The franchise is not just the preserve of the big national brands! SMEs seeking growth are increasingly choosing this approach. And with ten, twenty or fifty franchisees carrying their products and their brand, they can grow quickly.

You can gROW but you don’t necessarily need extra EMPLOYEES

Franchising enables rapid and relatively safe development for the franchisor, because the risk is shared with the franchisees. They pay royalties to the franchisor to use a recognised brand and service package, to develop the reputation of the brand in their territory. So, it’s mutually beneficial.

There’s no need to be a large national brand, well-known to the general public from the outset. There’s no need to have impact over a vast territory. There’s even no need to invest heavily, since each franchisee pays an entry fee that finances a large part of the initial costs.

The franchisor decides on the pace at which new franchises open. They are able to control and plan the growth of the franchise, which is in stark contrast to the roller-coaster ride of having to tackle markets head-on.

DO YOU HAVE A unique selling point?

The first step is the most important one: can your SME offer an easily-identifiable, differentiating concept, for which you can create a model, while maintaining real defensive barriers to competition? These are the questions all potential franchisees will want answered, before signing on the dotted line: after all they are entrepreneurs wanting to launch a profitable business. The very act of defining your concept, your USP, formalising what it offers, rendering it repeatable and communicable to others makes it real. It’s an excellent exercise for the Owner/Manager.
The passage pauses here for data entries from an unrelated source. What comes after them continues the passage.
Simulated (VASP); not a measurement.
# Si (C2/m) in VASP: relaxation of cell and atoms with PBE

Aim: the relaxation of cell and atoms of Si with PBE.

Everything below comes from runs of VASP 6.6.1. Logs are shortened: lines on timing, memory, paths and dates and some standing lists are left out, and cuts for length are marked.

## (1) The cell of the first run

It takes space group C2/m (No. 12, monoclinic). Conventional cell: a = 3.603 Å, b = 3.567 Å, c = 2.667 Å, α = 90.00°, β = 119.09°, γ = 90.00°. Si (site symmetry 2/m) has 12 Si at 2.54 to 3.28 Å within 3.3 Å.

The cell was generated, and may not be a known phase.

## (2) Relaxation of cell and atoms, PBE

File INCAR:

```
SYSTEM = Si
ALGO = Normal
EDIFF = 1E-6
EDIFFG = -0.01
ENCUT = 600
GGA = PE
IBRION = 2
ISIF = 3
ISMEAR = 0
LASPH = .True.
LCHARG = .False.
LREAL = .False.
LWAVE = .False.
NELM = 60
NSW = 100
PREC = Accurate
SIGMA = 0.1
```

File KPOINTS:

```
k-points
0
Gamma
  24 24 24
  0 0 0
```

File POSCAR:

There’s no need to have a revolutionary offer either: a franchise often involves reinventing a trade, as the example of Costa Coffee shows. The UK is full of bars and other cafés, but Costa Coffee has been able to do something different: offer high quality at competitive prices … This much-talked-about franchise sells coffee and other hot drinks in railway stations and shopping centres. Extremely banal really, except that the coffee is exceptionally good, that the point of sale is easily and instantly recognisable and the ‘barista’ prepares it with a carefully choreographed turn of hand …

don’t make mistakes in your choice of franchisee…

The second step is to choose carefully! Any SME signing franchise contracts with the first-comer runs the risk of paying dearly for it. Avoid the candidate who comes to the franchise after failing everywhere else: they will never behave as a boss should.  These types will make you responsible for their failure and will damage your reputation.

On the other hand, the right candidate is one who could go it alone, but chooses your franchise for a better chance of success and of achieving it more quickly. They will demonstrate the profitability of the concept and may become a leading light of the network, or even an expert who may contribute to its further growth. The first franchisees, in particular, must be chosen with extreme care: this is the base on which you will build.

Finally, the Owner/Manager who becomes a franchisor experiences a change in role. They’re no longer a ‘boss’ applying their authority on employees, but a business expert and facilitator working with entrepreneurs: their legitimacy will come from their technical skills and the quality of the connections they make.

Becoming a franchisor is not an obvious move: it requires a unique set of skills. Someone can have succeeded in their original activity and yet not know how to enable others to duplicate that success. Like any profession, there is a learning curve which makes the challenge highly motivating. This aspect alone, could justify the franchise adventure.